Inside this week | A bond for life

There was a Scotsman, a Welshman, an Irishman, an Australian and two Englishmen – it sounds like a bad joke, but it is in fact the story of James Bond – (see our review of the latest film: Skyfall), a narrative longer than most of our lives, which is showing no signs of ending. For many of us, Bond is our older brother. We grew up aspiring to be like him on Saturday afternoons and Christmas holidays, but then we reached adulthood and realised it had mostly been a fad.

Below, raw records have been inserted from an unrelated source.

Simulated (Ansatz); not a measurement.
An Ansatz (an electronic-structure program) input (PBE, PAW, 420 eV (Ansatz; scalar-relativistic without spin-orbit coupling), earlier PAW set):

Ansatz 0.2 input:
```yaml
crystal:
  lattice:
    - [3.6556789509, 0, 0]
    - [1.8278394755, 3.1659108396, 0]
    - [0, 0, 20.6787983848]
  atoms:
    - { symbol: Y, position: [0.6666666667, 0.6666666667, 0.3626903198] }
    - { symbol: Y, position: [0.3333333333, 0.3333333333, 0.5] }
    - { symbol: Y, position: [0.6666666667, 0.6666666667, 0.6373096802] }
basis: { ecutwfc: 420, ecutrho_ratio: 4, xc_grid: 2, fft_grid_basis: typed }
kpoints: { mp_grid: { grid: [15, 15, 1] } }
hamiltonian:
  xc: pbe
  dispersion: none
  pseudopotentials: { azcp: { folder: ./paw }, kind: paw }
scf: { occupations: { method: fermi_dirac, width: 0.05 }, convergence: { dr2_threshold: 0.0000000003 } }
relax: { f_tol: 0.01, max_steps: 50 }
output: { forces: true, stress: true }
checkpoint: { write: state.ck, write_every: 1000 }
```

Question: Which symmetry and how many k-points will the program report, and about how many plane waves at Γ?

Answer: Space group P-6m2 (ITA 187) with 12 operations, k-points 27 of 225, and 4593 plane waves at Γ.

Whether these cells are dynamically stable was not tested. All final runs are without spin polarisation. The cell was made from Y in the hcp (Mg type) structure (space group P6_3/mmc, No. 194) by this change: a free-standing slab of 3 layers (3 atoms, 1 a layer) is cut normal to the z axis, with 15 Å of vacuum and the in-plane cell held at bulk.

Because let’s face it: most of the films are crap, but you don’t really notice when you’re young. Case in point: A View to a Kill and On Her Majesty’s Secret Service. As a 13-year-old, I loved the former when it came out, but watch it today and it’s in danger of disappearing into one of Roger Moore’s liver spots, while OHMSS, the one I always had to switch off because it was boring, is clearly the best Bond film by a mile.

It’s not just my opinion. I’ve spoken to several fellow Bondologists (despite thinking most of the films are poor, I’m still obsessed with him: the trivia mostly) and we all seem to concur that despite George Lazenby’s inability to tell a joke, it’s the best. One of them, Mark Walker, the writer of the review, reckons you can always bank on a new Bond being good in his first film because of the increased investment in the product, and it’s a good point. Of the six, only The Living Daylights wouldn’t make my top ten.

So it’s good to hear Skyfall is a must-see. I’m proud I’ve seen every one at the cinema since Moonraker, although sometimes I wish I hadn’t bothered with Die Another Day.

Its star, Pierce Brosnan, fresh from his Danish flirtation in Love Is All You Need, might be interested to know the Irish Festival is coming to town; Donald Pleasance − Ernst Stavro Blofeld in You Only Live Twice − if he was still alive, would have enjoyed going to one of the Halloween parties to continue his hunt for Michael Myers; and Max von Sydow, who played Blofeld in Never Say Never Again (yeah, not an official film, we know, but Barbara Carrera: wahay!), will need to get his dog-collar out of the moth balls for CPH:DOX, which is screening The Exorcist in the 21st Century.  

You see, Bond is universal. His reach is indefatigable. Long may he continue!